Paradoxically, quantitative risk management was part of the problem. While risk models are useful tools for measuring risk, using models to tightly control risk is misguided and dangerous. Because no model is, or ever can be, a complete description of the complex dynamic system that is a market, all risk models fail to capture some risk. By eliminating all of the risks measured by their models, the quants transferred the risk in their funds into the areas their models could not measure and they did not understand.
Quant strategies produce remarkable profits in the early stages. But inevitably, the process becomes unstable and often ends with violent illiquidity events, such as the stock market crash of 1987, the Long-Term Capital Management-induced crisis in September 1998, and the quant meltdown in August 2007. The largest losses in those episodes were suffered by the most recent investors who were attracted by dazzling early performance records. Instead of consistent profits, the later investors were stuck with shocking losses realized during fund liquidation as investors fled from the imploding strategies.
As Harry Markowitz stated in the middle of the crisis, “…the layers of financially engineered products… combined with the high levels of leverage, proved to be too much of a good thing.”5
Fundamental not Quant Only four years after the last quant meltdown, over-engineered quantitative investment strategies are back. The latest incarnation is complexly optimized alternative betas. Such strategies attempt to engineer indices with the lowest possible volatility, the highest possible Sharpe ratio, or the maximum possible diversification. The more complex the engineering, the better the model performs in the backtest. As investors begin to adopt such narrow indices, early performance may be rewarding. Fund inflows will create buying and selling pressure on the same narrow set of securities. This pattern will create a brittle price structure resembling the Deacon’s Masterpiece and will set the stage for the next wreck.
Recognizing the trouble with quants, should we eschew quantitative study of security price movements and abandon risk models? Of course not! Advanced statistical methods are invaluable tools to help us understand securities markets. Likewise, risk models help us measure, monitor, and decompose the risks in our portfolios. For example, with regard to the Fundamental Index methodology, we use quantitative methods to demonstrate how and why companies with low market prices relative to fundamental measures of company size provide higher returns than companies with high market prices relative to fundamentals. We use risk models to examine whether and how value priced companies have different risk characteristics than other companies.
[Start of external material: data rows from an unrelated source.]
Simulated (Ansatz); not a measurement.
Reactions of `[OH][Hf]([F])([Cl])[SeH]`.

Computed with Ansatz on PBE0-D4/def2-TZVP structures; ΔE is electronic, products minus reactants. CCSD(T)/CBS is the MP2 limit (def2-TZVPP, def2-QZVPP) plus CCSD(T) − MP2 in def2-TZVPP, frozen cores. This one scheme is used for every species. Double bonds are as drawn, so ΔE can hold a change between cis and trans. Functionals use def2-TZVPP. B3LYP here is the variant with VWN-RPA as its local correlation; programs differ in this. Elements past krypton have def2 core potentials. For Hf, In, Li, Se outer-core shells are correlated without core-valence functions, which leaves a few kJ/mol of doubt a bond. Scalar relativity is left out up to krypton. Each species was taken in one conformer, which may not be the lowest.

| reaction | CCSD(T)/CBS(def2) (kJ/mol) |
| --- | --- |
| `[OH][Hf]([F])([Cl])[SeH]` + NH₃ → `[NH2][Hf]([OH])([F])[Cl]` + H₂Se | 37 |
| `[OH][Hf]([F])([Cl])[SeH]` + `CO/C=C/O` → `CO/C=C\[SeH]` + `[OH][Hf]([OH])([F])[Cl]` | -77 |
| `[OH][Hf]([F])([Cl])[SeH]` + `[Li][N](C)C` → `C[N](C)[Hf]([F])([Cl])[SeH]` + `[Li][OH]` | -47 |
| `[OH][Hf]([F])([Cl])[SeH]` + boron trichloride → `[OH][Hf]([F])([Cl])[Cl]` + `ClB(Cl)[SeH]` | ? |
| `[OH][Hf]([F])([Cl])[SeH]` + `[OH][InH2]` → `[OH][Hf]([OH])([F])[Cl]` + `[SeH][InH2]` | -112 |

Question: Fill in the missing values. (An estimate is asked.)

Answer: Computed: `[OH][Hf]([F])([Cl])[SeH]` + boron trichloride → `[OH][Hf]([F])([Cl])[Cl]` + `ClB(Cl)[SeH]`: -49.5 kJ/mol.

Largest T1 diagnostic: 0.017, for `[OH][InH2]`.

The Fundamental Index methodology is far less complex and therefore less risky than a highly engineered quant model. Fundamental weights are simple, logical, and stable. Fundamental Index portfolios are transparently constructed and broadly diversified. The Fundamental Index strategy uses the time-tested technique of systematic rebalancing to capture the long-term return premium offered by the market’s excess volatility.
The following passage from Holmes’ poem descries the end of the one-horse shay. But it could easily be a fitting narrative to the quant strategies during that fateful week in August 2007.
“…it went to pieces all at once, —
All at once, and nothing first, —
Just as bubbles do when they burst.
End of the wonderful one-hoss shay.
Logic is logic. That’s all I say.”
The performance of Fundamental Index strategies may break down occasionally over the long winding road to investment success, just as traditional index funds can create some nasty surprises. However, these setbacks are just that and eventually the Fundamental Index strategy’s simple and stable rebalancing process puts the portfolio back on track. That’s our logic. What do you say?
Endnotes
1. Oliver Wendell Holmes, 1890, The Deacon’s Masterpiece or The Wonderful “One-Hoss Shay”: A Logical Story, New York: Houghton, Mifflin and Company. Illustrations by Howard Pyle.
2. Amir E. Khandani and Andrew W. Lo, 2007, “What Happened to the Quants in August 2007?” Journal of Investment Management, vol. 5, Fourth Quarter
3. Khandani and Lo, 2007.
4. Richard Bookstaber, 2007, A Demon of Our Own Design: Markets, Hedge Funds, and the Perils of Financial Innovation, New York: Wiley.